Woodford’s own horse, Steel, came out of the Modesto area.
“He’d been pulling wagons and he got ringbone in his back feet really badly,” Woodford explains. “He was fairly well crippled and hopped around and they were talking about putting him down. A friend picked him up but couldn’t use him so he gave him to us. We put some corrective shoes on him and gave him injections in his feet to get the ringbone under control. He still has his sore days, but hell, he’s 15 years old.”
Woodford says that, while most of the horses love performing, jousting is an unnatural behavior for a pack animal and it takes a great deal of training.
“It kind of goes against their nature to sprint headlong at each other, especially with a big stick pointed at them,” Woodford laughs. “But they learn, and some are better than others. The longer they do it the better they are and some definitely enjoy it more than others. Steel, for instance, is quite the showman. Right before he’s going to do the show, his whole personality changes. He’s a complete ham.”
Yet for Woodford and the rest of the Knights of Avalon crew, jousting is much more than just a show or a sport. Like other members of the Renaissance Faire, their dedication to historical detail is painstaking.

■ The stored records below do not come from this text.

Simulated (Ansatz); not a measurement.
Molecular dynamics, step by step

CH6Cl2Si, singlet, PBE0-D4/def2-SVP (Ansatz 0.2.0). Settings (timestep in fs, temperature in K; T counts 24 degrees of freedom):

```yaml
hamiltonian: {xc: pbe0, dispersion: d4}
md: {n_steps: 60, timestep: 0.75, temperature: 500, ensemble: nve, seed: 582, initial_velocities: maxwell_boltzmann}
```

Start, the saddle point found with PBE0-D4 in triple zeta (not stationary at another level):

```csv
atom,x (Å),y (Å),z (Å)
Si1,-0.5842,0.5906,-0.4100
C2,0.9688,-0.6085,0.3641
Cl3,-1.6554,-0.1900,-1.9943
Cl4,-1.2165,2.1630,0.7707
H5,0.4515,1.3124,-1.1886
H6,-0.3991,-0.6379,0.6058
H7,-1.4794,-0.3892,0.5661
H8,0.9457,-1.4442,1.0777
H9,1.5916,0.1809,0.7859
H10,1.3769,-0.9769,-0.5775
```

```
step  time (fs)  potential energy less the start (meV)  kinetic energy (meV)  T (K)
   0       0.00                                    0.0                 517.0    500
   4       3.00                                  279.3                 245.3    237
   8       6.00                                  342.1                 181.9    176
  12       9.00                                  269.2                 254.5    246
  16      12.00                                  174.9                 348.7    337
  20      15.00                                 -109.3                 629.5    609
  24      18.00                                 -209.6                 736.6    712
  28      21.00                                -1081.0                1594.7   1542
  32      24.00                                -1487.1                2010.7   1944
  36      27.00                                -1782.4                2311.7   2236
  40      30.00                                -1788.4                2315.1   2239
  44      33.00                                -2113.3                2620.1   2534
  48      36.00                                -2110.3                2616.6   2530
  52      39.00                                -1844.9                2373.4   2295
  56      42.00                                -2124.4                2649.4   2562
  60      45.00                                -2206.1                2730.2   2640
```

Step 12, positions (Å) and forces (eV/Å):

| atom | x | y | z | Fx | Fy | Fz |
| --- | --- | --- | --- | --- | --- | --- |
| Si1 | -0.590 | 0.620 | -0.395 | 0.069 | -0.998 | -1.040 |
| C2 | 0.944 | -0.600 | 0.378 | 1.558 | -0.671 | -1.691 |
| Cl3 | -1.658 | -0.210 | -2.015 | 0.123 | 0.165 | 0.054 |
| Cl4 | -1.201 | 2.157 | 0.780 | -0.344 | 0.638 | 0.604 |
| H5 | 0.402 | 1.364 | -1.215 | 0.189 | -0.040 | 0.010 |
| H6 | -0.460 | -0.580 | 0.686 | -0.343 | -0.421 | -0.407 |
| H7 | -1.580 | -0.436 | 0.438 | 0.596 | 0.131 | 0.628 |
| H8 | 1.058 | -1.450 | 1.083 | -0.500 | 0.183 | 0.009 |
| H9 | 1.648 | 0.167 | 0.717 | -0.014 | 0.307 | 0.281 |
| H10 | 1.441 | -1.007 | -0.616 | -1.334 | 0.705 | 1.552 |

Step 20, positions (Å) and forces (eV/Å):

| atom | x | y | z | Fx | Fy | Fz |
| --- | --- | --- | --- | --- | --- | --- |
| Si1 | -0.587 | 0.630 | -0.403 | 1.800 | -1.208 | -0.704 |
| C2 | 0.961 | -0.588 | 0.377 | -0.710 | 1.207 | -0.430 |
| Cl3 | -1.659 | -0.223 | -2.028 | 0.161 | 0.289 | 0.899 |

“With the exception of some extra pads in our armor and a few anachronistic jokes, we’re very close to being completely historically accurate,” Woodford says. “Most of the armor is all custom-made in the way it was done. The costumes are handmade and authentic. The show itself, the jousting, is very close to what was done. We’re one of the few troupes in the world that does true full-contact jousting.”
As for the knights themselves, Woodford says they’re a special breed. “These guys don 150 pounds of armor and risk life and limb for the sheer thrill of it. They’ve been hit in the head a lot, but they’re great horsemen and great showmen and really great athletes.”
“I do it for the kids,” he says with a smile. “The magic in the eyes of the kids. I love it.”